Monday, January 22, 2007

Nanny''s Stuffed Mushrooms

Makes as many as you want

These are very, very good. When my mother told me this was how Nanny made them, I was sure she was wrong. She wasn’t. Please read the whole recipe before you start.

Large cultivated white mushrooms (If you can find the very large ones packaged specifically for stuffing, get them.) or cremini mushrooms
Plain dry breadcrumbs (NOT seasoned)
Salt and pepper
Pinch of dried oregano
Olive oil

Preheat the oven to 350°F.

Remove the stems from the mushrooms and coarsely chop them. Place the chopped stems in a bowl and add plain dry breadcrumbs. The amount of breadcrumbs is scant — about ¼ cup for a large package of mushrooms.

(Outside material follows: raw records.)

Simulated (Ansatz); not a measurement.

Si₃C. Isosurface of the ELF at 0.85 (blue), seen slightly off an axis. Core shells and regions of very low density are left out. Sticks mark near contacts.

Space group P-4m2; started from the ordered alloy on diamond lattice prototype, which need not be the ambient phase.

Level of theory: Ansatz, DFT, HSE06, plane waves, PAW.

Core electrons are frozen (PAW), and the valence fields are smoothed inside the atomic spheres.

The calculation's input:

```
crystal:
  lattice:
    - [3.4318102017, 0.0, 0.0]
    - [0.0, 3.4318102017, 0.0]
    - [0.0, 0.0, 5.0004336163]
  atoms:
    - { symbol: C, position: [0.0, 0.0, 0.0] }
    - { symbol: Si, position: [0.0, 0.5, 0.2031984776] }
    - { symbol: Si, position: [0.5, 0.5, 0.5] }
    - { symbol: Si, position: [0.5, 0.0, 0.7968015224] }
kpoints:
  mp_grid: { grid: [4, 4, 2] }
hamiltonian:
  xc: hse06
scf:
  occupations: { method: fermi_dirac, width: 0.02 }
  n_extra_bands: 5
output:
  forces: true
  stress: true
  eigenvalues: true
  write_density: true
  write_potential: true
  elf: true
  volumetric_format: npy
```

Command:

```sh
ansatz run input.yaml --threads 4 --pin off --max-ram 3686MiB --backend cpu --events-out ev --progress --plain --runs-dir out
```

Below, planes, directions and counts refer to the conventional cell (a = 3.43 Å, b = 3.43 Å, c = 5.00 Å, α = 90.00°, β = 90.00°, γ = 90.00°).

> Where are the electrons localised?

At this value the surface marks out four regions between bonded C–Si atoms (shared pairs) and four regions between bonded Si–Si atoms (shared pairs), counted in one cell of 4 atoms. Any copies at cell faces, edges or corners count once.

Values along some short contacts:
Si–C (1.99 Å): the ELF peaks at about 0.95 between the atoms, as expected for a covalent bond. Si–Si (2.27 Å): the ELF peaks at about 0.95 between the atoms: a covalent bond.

Add a little salt and pepper and a pinch of dried oregano, crushing the oregano with your fingers as you add it.

DO NOT ADD ANY LIQUID INGREDIENTS. DO NOT COOK THE STUFFING.

Arrange the mushroom caps open side up in a baking pan. Fill the indentations with the stuffing mixture, which will seem much too dry and will fall out a little. This can be prepared in advance to this point.

Drizzle lightly with olive oil. The mushrooms do not need to be coated with oil.

Bake for 20 to 30 minutes, until sizzling and lightly browned. The amount of time will depend on the size of the mushrooms.

The cook gets to eat all the little crunchy bits in the bottom of the pan.

1 comment:

  1. OMG Wick. You know I don't even like mushrooms, yet I LOVED this dish you made. This is yummy.